Its midnight here now, and we have to wake up at 6 am to go to Lake Botos. However, I doubt my ability to sleep well tonight as nervousness about using the sensors that we have been working so hard on builds up over night.
Oh my goodness! Today was amazing! This time we did a tourist track adventure. I was able to convince the group to do “combo number 4” which was canopy and canyoneering. However, Don and Prof Clark pooped out on us and stayed behind. After an 8:30am breakfast, we meet at the reception area to take a bus over to the canopy. Canopy is better known as zip lining or in this case, zip lining through the rainforest.
We took a peak in the center’s poison frog garden (like a butterfly garden) and saw an amazing painted frog. We’ll have to ask Prof Clark’s son what species it is!

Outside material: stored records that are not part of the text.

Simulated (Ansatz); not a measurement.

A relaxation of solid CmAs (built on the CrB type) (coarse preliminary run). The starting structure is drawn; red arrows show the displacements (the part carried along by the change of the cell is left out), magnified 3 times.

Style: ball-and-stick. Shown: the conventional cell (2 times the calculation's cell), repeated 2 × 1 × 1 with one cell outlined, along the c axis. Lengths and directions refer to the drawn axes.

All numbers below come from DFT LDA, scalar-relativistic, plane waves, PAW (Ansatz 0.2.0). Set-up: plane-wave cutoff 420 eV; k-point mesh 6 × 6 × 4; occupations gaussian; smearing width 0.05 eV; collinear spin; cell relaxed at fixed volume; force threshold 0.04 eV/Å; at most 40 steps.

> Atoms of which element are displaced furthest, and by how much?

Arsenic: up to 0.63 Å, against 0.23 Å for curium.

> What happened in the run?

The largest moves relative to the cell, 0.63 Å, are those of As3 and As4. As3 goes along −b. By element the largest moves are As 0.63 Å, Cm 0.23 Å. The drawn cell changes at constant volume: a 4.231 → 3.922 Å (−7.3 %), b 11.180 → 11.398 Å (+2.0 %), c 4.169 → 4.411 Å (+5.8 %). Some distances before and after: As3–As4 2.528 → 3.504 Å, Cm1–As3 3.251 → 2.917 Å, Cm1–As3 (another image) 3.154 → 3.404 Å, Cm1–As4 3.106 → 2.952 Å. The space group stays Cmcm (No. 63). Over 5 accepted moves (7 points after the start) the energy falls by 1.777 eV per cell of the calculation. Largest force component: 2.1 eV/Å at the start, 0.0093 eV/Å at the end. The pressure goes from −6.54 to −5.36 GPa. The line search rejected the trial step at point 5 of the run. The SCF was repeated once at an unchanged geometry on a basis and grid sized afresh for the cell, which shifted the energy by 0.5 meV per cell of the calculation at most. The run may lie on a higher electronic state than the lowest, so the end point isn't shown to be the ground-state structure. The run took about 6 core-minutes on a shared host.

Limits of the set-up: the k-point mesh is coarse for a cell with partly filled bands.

The zip lining was so cool. We went on the seven cable track. For the first line, Nick and Akhil were both pressing down with their back hand too much in the beginning which slowed them down a decent amount. Nick ended up having to pull himself in about 10 feet which isn’t that bad. However, Akhil stopped halfway. We were trying to shoot at him to have him pull himself in but he apparently couldn’t hear us. The guide ended up going out and towing him in to the dock. It was hilarious. 🙂
After that excitement, it was a much more smooth adventure. The views were amazing. Although, Nick claims we were going too fast to really enjoy them. My favorite line was the one where we just let go of the line and coasted through the forest. I just got to lean back and enjoy the ride. Akhil liked the fast ones because he didn’t have to worry about not making it to the end. 😀
After the zip lining, we scampered over to the canyoneering. Yet again the ambiguous name hides a really cool extreme adventure. Canyoneering is, in this case, rappelling down a water fall. Yup. That’s right. We headed into the forest and rappelled down two dry areas and two wet ones. The hike between the rappels was almost as much fun as the actual rappel. We had to climb over boulders and jump and wade through creeks. At one point they had us actually cannonball into a water hole that was at least seven feet deep!
At the second rappel, I began it well and was actually jump rappelling. It was great. Until I missed the ground and tried to go for the wall but it had disappeared. There was a jut out in front of the wall near my feet. As you might have guessed, I face planted into the wall of the cliff. Sigh. I was fine though! I didn’t even drop my cable! I made it back down in one piece with only a little scrape on my leg. And boy, was it an adventure!
Once we got back to the canyoneering starting point, we were given the option of jumping into a quick rinse off shower, handed a warm, dry towel, and herded up the stairs to food. They had a slideshow going of our photos already and served us a buffet of rice, beans, pineapple, and a few others that I don’t know what to call them but they were good!
They drove us back to the hotel where we worked on sensors until dinner. We ended up going into the “village” and got pizza of all things. Then we shopped around for a little bit. The boys bought a few souvenirs and I got myself a magnet for my collection. Finally, we came back for more sensor work of course. The Ph sensor is almost working and the CO2 sensor is good to go!
All in all, today was an awesome day! We zip lined through a rainforest, rappelled down a waterfall, and shopped in the village. I’m happy!